OK, I've seen the light and am switching over to use spider.pl. So far I've
gotten it to use SwishSpiderConfig.pl and point to my local host to find 4
URLs (which is correct). However, it is not indexing the output and it's
probably issues with the filter object? Here is the output from swish-e
using the following command line:
C:\SWISH-E>C:\Swish-E\swish-e -S prog -c C:\Swish-E\conf\siteindexpl.config
Warning: Configuration setting for TmpDir 'C:/Inetpub/Indexes/Temp' will be
over
ridden by environment setting 'C:\DOCUME~1\klingen2\LOCALS~1\Temp'
Indexing Data Source: "External-Program"
Indexing "prog-bin/spider.pl"
External Program found: ./prog-bin/spider.pl
C:\SWISH-E\prog-bin\spider.pl: Reading parameters from
'SwishSpiderConfig.pl'
-- Starting to spider: http://localhost/ --
?Testing 'test_url' user supplied function #1 'http://localhost/'
+Passed all 1 tests for 'test_url' user supplied function
?Testing 'test_response' user supplied function #1 'http://localhost/'
+Passed all 1 tests for 'test_response' user supplied function
?Testing 'test_url' user supplied function #1
'http://localhost/affidavit.pdf'
+Passed all 1 tests for 'test_url' user supplied function
?Testing 'test_url' user supplied function #1
'http://localhost/TerminationCheck
list.pdf'
+Passed all 1 tests for 'test_url' user supplied function
?Testing 'test_url' user supplied function #1 'http://localhost/OEHowTo.pdf'
+Passed all 1 tests for 'test_url' user supplied function
! Found 3 links in http://localhost/index.htm
?Testing 'filter_content' user supplied function #1 'http://localhost/'
?Testing 'test_response' user supplied function #1
'http://localhost/affidavit.p
df'
+Passed all 1 tests for 'test_response' user supplied function
?Testing 'filter_content' user supplied function #1
'http://localhost/affidavit.
pdf'
?Testing 'test_response' user supplied function #1
'http://localhost/Termination
Checklist.pdf'
+Passed all 1 tests for 'test_response' user supplied function
?Testing 'filter_content' user supplied function #1
'http://localhost/Terminatio
nChecklist.pdf'
?Testing 'test_response' user supplied function #1
'http://localhost/OEHowTo.pdf
'
+Passed all 1 tests for 'test_response' user supplied function
Summary for: http://localhost/
Connection: Keep-Alive: 3 (1.5/sec)
Skipped: 4 (2.0/sec)
Unique URLs: 4 (2.0/sec)
Removing very common words...
no words removed.
Writing main index...
err: No unique words indexed!
.
I can understand the tempdir warning which is no problem. I'm not sure how
to get Swish-e to actually build the index. This is my siteindexpl.config
file:
# Include our site-wide configuration settings:
IncludeConfigFile conf/settings.config
# Specify the program to run
IndexDir prog-bin/spider.pl
# When running under the "prog" document source method you can
# pass a list of parameters to the program (specified with -i or IndexDir).

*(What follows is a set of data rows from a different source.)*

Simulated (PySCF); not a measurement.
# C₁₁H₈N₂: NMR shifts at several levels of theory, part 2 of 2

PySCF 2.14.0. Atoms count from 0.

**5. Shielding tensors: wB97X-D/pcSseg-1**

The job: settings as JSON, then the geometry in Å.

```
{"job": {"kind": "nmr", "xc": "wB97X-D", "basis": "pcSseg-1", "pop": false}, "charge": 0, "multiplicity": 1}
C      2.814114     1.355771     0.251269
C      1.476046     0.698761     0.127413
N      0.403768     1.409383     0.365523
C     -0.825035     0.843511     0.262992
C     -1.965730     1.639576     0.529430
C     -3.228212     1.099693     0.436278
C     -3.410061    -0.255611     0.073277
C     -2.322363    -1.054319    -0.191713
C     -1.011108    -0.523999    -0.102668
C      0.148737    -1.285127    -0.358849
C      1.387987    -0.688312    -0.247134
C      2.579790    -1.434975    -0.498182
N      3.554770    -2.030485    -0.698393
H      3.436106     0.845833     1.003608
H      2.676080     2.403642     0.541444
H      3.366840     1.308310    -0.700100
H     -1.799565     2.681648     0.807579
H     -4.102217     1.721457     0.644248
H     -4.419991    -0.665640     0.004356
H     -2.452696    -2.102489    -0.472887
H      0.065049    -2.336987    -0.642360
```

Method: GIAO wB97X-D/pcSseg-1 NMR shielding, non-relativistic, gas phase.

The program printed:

# If a parameter is passed to spider.pl, it will use that as the
configuration
# file.
# As a special case, the word "default" followed by URL(s).
# In this case the spider will use default settings to spider the provided
URLs.
# SwishProgParameters default http://35.8.31.67
# SwishProgParameters default http://www.hr.msu.edu/hrsite
# Note: the default used by spider.pl is SwishSpiderConfig.pl.
# See prog-bin/SwishSpiderConfig.pl for examples
# that include filtering PDF and MS Word documents.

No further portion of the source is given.